Hi. Today we had a photo call for "Sound of Music". It went very well. First I met three really nice interns AND I got to have Jeff Landen put his hand on my shoulder. Jeff Landen is a very talented actor who I find very nice. I think I like him.
Tomorrow I have a rehearsal from 130-430. Cathy's going to have to be alone for three hours. I feel so bad for her. I mean if I was at her beach house and she had to go somewhere for three hours I would be boiling mad. Cathy doesn't seem too mad, but she's unpredictable. I think she's trying very hard to hide her disappointment. Oh well. Its her problem, not mine. That sounds rude but at this time and place acting is the most important thing in my life. Even more important than friends (sorry Cathy!)
Today me, Cathy and my brother played Monopoly. Cathy and I won (actually I think I won but it would be rude to say that). For dinner tonight we're having Annie's Pasta (yum!) and salad (yuck!)

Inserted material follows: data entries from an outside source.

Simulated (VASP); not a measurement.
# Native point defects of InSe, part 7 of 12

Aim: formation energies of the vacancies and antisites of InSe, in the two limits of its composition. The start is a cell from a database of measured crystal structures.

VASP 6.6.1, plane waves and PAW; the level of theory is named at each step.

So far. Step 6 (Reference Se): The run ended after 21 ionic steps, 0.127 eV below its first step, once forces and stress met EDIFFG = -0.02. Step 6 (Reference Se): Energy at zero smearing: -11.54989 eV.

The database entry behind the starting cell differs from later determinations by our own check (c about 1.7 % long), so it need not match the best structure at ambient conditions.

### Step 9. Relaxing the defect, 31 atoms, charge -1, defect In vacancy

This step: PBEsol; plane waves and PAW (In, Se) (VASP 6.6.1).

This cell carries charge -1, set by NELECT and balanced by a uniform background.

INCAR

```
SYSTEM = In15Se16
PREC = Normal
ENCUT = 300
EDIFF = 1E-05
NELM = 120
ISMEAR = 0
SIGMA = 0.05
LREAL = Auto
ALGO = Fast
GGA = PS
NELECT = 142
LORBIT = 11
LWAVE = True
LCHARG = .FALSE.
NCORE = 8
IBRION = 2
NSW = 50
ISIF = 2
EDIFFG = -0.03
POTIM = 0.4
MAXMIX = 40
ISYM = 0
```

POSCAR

WOW I think highly of myself. I mean honestly, I take myself so seriously. I'm all "worried" about Cathy when in reality I have to imagine Cathy was downright EXCITED to get a three hour break from me. I would be. Not only am I a professional actress who is prioritizing her career, I am also a Monopoly prodigy. AND i'm so modest that I let Cathy think she's helped me win. Sigh. It's hard being so wonderful.
Oh and Jeff will probably reappear. My crush on him is ongoing, though in retrospect there's pretty much NO chance he was actually straight. My desire for boys who have zero interest in me is pretty fucking strong at this point. Older men, gay men, boys who have TOLD me they aren't interested.... I love them all.